Pay to be paid rule upheld once again

The English Court of Appeal today handed down judgment in the Solomon Trader appeal, dismissing the appeal and confirming the continuing validity of pay first clauses in the context of marine liability insurance policies.

Campbell Johnston Clark acted for the successful P&I underwriters, who were represented at trial by John Passmore KC and Caleb Kirton of Quadrant Chambers.

Alistair Johnston, Maria Borg Barthet, Richard Hickey, and Dimitris Kroustallis summarise the judgment in MS AMLIN MARINE NV v King Trader Limited and Others [2025] EWCA Civ 1387. A full copy of the judgment can be found here.

Facts

In February 2019, the Solomon Trader grounded in the Solomon Islands. In a subsequent Hong Kong arbitration, the Charterers were held liable to the Owners and ordered to pay around USD 47 million in damages.

At the time, the Charterers were insured by MS AMLIN for charterers’ liability risks. After the incident, the Charterers became insolvent and could not satisfy the arbitration awards, prompting the Owners to pursue MS AMLIN directly for payment under the insurance policy.

It was common ground that Owners and their insurers were entitled to claim against MS AMLIN under the Third Parties (Rights against Insurers) Act 2010, subject to the operation of the pay to be paid rule found in MS AMLIN’s policy.

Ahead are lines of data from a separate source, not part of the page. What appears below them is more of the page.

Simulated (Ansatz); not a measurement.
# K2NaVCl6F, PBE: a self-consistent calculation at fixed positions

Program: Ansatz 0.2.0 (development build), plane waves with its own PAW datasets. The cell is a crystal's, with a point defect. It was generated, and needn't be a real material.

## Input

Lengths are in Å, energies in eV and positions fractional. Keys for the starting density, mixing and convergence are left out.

MS AMLIN commenced proceedings against Owners, Charterers, and Owners’ insurers, seeking declarations that: (a) the policy incorporated the pay to be paid clause, and (b) the clause would survive any transfer of rights to Owners and/or their insurers under the Third Parties (Rights against Insurers) Act 2010 (“Act”). 

High Court judgment

The first instance judgment was handed down by Foxton J on 16 July 2024. In short, the judgment upheld the validity of MS AMLIN’s pay to be paid rule. A copy of CJC’s article at the time can be found here.

Court of Appeal judgment

The appeal was heard by the Master of the Rolls, Lord Justice Males, and Lord Justice Singh. It is worth reading in full for the helpful guidance it offers on a range of points, but in particular as to the scope of the so-called ‘red hand’ doctrine, which had previously been somewhat uncertain. The three main arguments raised on appeal were:

Inconsistency

The Appellants argued that the terms of the insurance policy were inconsistent. They argued that on the one hand the insurance policy required insurers to indemnify the policyholder when an arbitration award established their liability, whereas the pay first clause provided that there was no right of recovery until that award was paid. How, the Appellants asked, could those two terms be read together?

Having reviewed the key judgments in this area, the Court of Appeal applied  the legal test as summarised by Males LJ in The Nounou [2021] which focused on whether one term deprived the other term of any effect. Applying this test, the Court held that there was no inconsistency.

Red hand

The part of the judgment that dealt with the so-called ‘red hand’ argument is particularly interesting, since it deals with a point that does not arise often in the commercial context and was of somewhat uncertain application up until now. It is now clear that:

  1. The red hand doctrine does exist, although a better phrase might be ‘the onerous clause doctrine’;
  1. It can be applied both to consumer and commercial contracts;
  1. The threshold needed to establish that a clause is onerous or unusual is high;
  1. The doctrine is unlikely to apply in commercial contracts where the parties are of broadly equal bargaining power;
  1. The doctrine is unlikely to apply where the challenged clauses in question are usual terms regularly encountered in the business; and
  1. Where it does apply, the doctrine means that the clause in question will not apply unless it can be shown that it was fairly and reasonably brought to the other contracting party’s attention.

Applying this test to the facts, the Court of Appeal did not hesitate to find that the onerous clause doctrine had no application on the facts. Pay first clauses were not unusual in the P&I context, and were not in any case generally onerous. In addition, the policyholder in this case had been represented by professional brokers who should have advised them of any important terms such as this, and the parties were of roughly equal bargaining power.

Incorporation

Finally, the argument that MS AMLIN’s general terms and conditions were somehow not incorporated into the policy was dealt with very briefly as an entirely unsustainable point.

Judgment

The Court of Appeal upheld the first instance judgment.

Conclusion

The Court of Appeal endorsed the reasoning of the judge in the court of first instance, reaffirming that a pay to be paid provision does not become onerous or unusual merely because of the potential hardship it may cause to an insured (or third parties) in the event of insolvency. Rather, such clauses are a recognised and longstanding feature of the marine insurance market.

This outcome will be welcomed by both commercial and mutual marine insurers.